Résolu : Re:MKL Krylov Schur iterative routine error for big system size

kumar__aman · ‎04-06-2021

Dear Developers

I am using Intel MKL Krylov Schur algorithm using this "mkl_sparse_d_ev(&which, pm, A, descr, k0, &k, E, X, res)" subroutine.

It perfectly gives me "K" lowest and highest eigenstates for small system size. But it gives me an error when I increase my system size lets say N=745472 and number of non zero elements are

n=45846528 , which is nearly n=61.5*N. I am trying to evaluate first 4000 eigenvalues and it gives an error saying

"mkl_sparse_d_ev output info 5".

While compiling the code I am using ILP64 interface. I dont think this is a memory issue. Please help me regarding this. Let me know If you need the code script to verify.

Thanks

aman

Gennady_F_Intel · ‎07-08-2021

The issue is closing and we will no longer respond to this thread. If you require additional assistance from Intel, please start a new thread. Any further interaction in this thread will be considered community only.

Voir la solution dans l'envoi d'origine

Kirill_V_Intel · ‎04-06-2021

Hi!

Having the code will help us to provide a quicker and more confident answer. Just based on your description, there can be multiple reasons for what could happen inside the eigensolver and lead to the output you got.

Please, share a reproducer (code + compilation/linking) if it is possible. Also, specify which version of MKL/oneMKL you're using if it is known.

Thanks,
Kirill

kumar__aman · ‎04-06-2021

Thanks for the reply!

Here I am attaching the very small code, firstly I am loading the row, column and value arrays in CSR format in zero based indexing and then sending the job to the mentioned Krylov Schur subroutine.

I am using Ctype library to use the c code in python, first I am compiling my c code(example.c) and then using it in python code test.py (please change extension to .py).

I am also attaching my compiling script (please extension to .sh)

Please download this array_file_npz file from google drive, since it is large(525 Mb) in size could not attach here.

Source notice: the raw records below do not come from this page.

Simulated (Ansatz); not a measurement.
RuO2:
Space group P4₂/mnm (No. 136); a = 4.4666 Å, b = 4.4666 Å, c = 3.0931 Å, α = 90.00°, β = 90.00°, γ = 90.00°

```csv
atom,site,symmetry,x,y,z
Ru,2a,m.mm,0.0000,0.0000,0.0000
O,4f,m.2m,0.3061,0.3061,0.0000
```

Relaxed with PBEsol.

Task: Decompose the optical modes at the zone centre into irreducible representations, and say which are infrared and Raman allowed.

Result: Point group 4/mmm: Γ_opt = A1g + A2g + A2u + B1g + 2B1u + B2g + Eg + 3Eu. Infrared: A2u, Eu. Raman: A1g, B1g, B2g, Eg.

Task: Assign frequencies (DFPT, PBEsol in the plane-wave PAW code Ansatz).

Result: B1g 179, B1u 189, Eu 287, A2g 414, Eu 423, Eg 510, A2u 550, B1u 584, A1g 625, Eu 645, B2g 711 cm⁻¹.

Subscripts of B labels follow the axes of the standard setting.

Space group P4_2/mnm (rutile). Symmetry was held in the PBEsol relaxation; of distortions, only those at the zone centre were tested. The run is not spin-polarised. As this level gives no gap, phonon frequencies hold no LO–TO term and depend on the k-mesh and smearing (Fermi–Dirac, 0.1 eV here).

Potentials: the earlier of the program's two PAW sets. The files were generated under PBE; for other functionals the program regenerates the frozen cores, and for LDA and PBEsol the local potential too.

So, I first compile my c code using

./compile.sh

then I run my python code which uses the intel code

python test.py

Please let me know, If there is any issue.

Thanks

aman

kumar__aman · ‎04-07-2021

Dear Developers

As you mentioned, there can be many reasons for that error. Can you list all possible ones?

Kirill_V_Intel · ‎04-07-2021

Hi,

I better not dive into possible reasons as they are all quite specific to the internal code and unless I see the exact reason, it is hard to recommend whether it is possible to do anything on your side.

A small update. I've checked your reproducer and reproduced the failure. I'll need to have a second look to identify the reason but the execution ends up with a segmentation fault, while consuming 30+ Gb of RAM, for GNU threading. For Intel OpenMP, the execution ends up without any errors )and also consumes about 30 Gb of RAM).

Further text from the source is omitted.